While VR promises to take gamers to another world, AR has the potential to bring the game elements into your own neighborhood or home.
Just in time for Halloween, ARZombi places your living room into the epicenter of a zombie outbreak, with your ARKit-compatible iPhone or iPad acting as your eyes and your weapon.
The game, which we reported on previously, is now available in the App Store. It uses ARKit to establish the floor's location, players mark the openings of the front door and windows to the left, right, and rear walls of the room. This sets the bounds of the game space and the points of ingress for zombies to invade, with the door and windows acting as portals to a virtual neighborhood.
ARZombi is a first-person shooter, with your device's camera providing the viewpoint. Various weapons and tools, as well as their controls, are overlaid on this view. By default, your gun is drawn, with sights appearing in the center of the screen and a trigger button to the right. When your ammo is depleted, a spiked club is armed instead. When standing in front of door or window, a hammer appears, and players are tasked with tapping the screen to nail boards across the opening.

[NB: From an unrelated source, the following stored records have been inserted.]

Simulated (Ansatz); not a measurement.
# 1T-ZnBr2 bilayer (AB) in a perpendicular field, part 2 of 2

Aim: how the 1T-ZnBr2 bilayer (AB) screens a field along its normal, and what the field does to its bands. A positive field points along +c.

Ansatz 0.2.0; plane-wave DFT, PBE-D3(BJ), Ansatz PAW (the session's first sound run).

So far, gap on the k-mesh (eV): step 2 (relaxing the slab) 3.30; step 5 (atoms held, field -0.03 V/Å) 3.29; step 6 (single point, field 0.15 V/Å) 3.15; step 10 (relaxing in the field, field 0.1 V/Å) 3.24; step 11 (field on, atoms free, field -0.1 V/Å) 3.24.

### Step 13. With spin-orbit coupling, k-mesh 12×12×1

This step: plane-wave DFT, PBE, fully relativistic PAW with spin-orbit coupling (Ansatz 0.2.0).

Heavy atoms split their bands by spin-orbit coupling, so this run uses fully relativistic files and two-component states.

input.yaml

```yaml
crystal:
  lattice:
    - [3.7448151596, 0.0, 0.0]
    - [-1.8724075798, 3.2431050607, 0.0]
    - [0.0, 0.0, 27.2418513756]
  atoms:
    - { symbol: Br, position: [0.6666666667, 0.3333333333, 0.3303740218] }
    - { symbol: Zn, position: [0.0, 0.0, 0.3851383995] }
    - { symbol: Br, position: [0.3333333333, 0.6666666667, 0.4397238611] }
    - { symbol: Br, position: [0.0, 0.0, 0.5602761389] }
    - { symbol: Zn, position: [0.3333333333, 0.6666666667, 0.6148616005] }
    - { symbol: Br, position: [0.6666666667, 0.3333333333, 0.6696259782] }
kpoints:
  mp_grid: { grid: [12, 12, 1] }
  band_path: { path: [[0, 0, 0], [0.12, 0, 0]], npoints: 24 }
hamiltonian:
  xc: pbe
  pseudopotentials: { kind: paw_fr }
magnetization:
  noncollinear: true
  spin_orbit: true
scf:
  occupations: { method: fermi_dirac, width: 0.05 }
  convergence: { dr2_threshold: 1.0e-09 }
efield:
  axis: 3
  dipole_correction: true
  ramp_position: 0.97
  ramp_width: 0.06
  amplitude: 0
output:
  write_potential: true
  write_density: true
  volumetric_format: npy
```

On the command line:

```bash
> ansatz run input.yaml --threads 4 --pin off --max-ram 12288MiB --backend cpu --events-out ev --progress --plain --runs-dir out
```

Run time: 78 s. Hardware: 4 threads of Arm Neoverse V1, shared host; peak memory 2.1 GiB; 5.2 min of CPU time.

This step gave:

The game currently has only a survival mode, with players fending off waves of attackers. (A story campaign and multiplayer mode will arrive in a future update.)
Overall, I found the game entertaining. The gameplay demands that you scurry around the house to keep entrances boarded or to eliminate the undead who make their way in. You've got to keep your head on a swivel, lest you are ambushed by an attacker. (I inadvertently had the game's sound muted, which increased the difficulty.)
However, it is a little rough around the edges. In the version of the game I played, the world tracking became wildly inaccurate at times, with zombies floating in mid-air instead of walking along the floor. A spokesperson admitted that this is a known issue, and the developers hoping to have it fixed with a forthcoming update.
There are other areas of the UI that could use some spit and polish. For instance, there is an unskippable tutorial on how to set up the door and windows that I don't need to see everytime I start the game. Also, the health meter is shown as a percentage instead of a standard health bar.
The game also has some difficulty setting boundaries for rooms (or, in my case, the first floor of the house) that are not perfect squares or rectangles. Without getting into too many specifics, the floorplan for the first floor of my house looks like an uppercase Q and C smooshed together. Because of the configuration, the zombies are not always occluded by walls as they should be. At times, the doors and windows would not anchor in the right locations. I consider these shortcomings of the platform, though. If ARKit were able to detect walls, this probably would not be an issue.
Despite its flaws, the game has a modest enough price tag ($0.99) to merit an install, particularly for fans for first-person shooters and the horror genre.